The plan seemed perfect.
LeBron James had agreed to take his talents to South Beach. He would join Dwyane Wade and Chris Bosh to form a Big Three that most believed would shepherd in an instant dynasty.
All three took less money to play together and, yes, there were other details to be attended to — other players signed, other men who would make up the Miami Heat's sure-thing squad.
But those things seemed incidental. Going into this season, long before these playoffs began, the Heat's ascendance seemed sure.
Still, head coach Erik Spoelstra kept saying, "We knew this wasn't going to be easy." How true.
Seventy-two wins. Multiple championships. An unstoppable machine. The Chosen One averaging triple-doubles. The wins coming sure and easy. That's what was expected.
Fast forward to this past Sunday. Many months, an 82-game regular season and a 3-1 opening-round playoff series lead later, the Heat have experienced the fact that all perfect plans can go wrong.
There is no perfect crime. And there is no perfect sports team.
Two men, the evidence of this, sat on the bench Sunday as the Philadelphia 76ers stormed back from six down with 94 seconds to play to send the series back to Miami.
Udonis Haslem, inactive but with the team, was the first reminder. Mike Miller, at the moment not a player Spoelstra will turn to, was the second.
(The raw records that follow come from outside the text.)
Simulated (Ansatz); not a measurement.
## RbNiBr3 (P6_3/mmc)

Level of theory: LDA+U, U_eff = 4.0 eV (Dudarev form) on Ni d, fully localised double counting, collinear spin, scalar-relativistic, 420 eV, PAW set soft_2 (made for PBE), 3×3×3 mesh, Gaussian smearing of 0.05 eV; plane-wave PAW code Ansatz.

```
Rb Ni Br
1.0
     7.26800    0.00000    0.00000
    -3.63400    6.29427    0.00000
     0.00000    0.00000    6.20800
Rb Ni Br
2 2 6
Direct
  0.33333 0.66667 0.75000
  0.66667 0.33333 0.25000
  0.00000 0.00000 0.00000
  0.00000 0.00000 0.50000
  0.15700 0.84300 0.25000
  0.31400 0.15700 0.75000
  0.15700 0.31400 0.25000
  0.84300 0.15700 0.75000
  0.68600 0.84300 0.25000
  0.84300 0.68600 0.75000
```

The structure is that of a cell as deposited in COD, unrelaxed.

The Heat have had their struggles. But it's these two guys, players that few thought would dictate the team's success or failure, who have arguably had the most impact on this season.
Last summer, with little salary cap space remaining, Heat architect and team president Pat Riley pulled off a quieter but equally impressive coup.
He signed hometown guy Haslem to a five-year, $20.3 million contract. He signed Mike Miller to a five-year, $29 million deal. Both players reportedly spurned more money to be members of the Heat.
So Miami locked up its fourth and fifth options until 2015, enhancements to the Big Three who would make the playing field even more unfair.
Haslem would supply the heart, interior toughness, rebounding and grit the Big Three could use around them. And Miller would drop 3-pointers from the open space the Big Three would create, throwing in his size and ball-handling skills for good measure.
A Big Three. A solid and trustworthy Accompanying Two. And a group of veterans to fill the void. Riley had outdone himself.
Then reality hit. On Nov. 22, with the Heat still trying to find themselves as a team, Haslem left a game against the Indiana Pacers with a foot injury. He has not played since.
The Heat have desperately missed his defensive sturdiness, his underrated offense and, most notably, his rebounding presence. The absence of his toughness and unflappable approach also has been keenly felt.
Then there's Miller, who has been hobbled by injuries but right now simply is banished to the bench. He played less than three minutes in the Heat's first playoff game. Slightly more than three minutes in the second. And he did not play at all in Games 3 and 4 — the culmination of an awful year for the affable, talented swingman.
Miller's 3-point shooting has dropped from 48 percent last year to 36 percent this season. He's scoring 5.6 per game compared to a career average of 13.2.
But mostly he's looked off: tentative, awkward, not ready for the grueling games the Heat face night in and night out. Perhaps it's his thumb. Perhaps it's the concussions. Perhaps it's something else.
Regardless, this wasn't part of the plan. Both guys were supposed to perfectly complement the Big Three.
Instead, the Heat are getting by on the perimeter with guys like Mike Bibby, James Jones and Eddie House. Inside, Zydrunas Ilgauskas has done what he can, and Joel Anthony has provided a spark on defense and an energy boost on both sides of the court.
But overall, Miami has had a glaringly soft and mostly uninspired supporting cast. To see Haslem and Miller on the bench, for different reasons, is to remember how this was supposed to go: much more easily.
Nonetheless, barring a historic collapse, the Heat will face a rejuvenated Boston Celtics team out for blood. But Miami will be ready, too. The Heat have played their best basketball of late and should give Boston everything it can handle.
Minus a healthy Haslem and a viable Miller, Miami's task is going to be that much harder. But not necessarily impossible.
The perfect plan has been flawed by fate and circumstance. What remains to be seen is whether what Riley conceived last summer can, even with its unforeseen problems, be enough to live up to all its hype.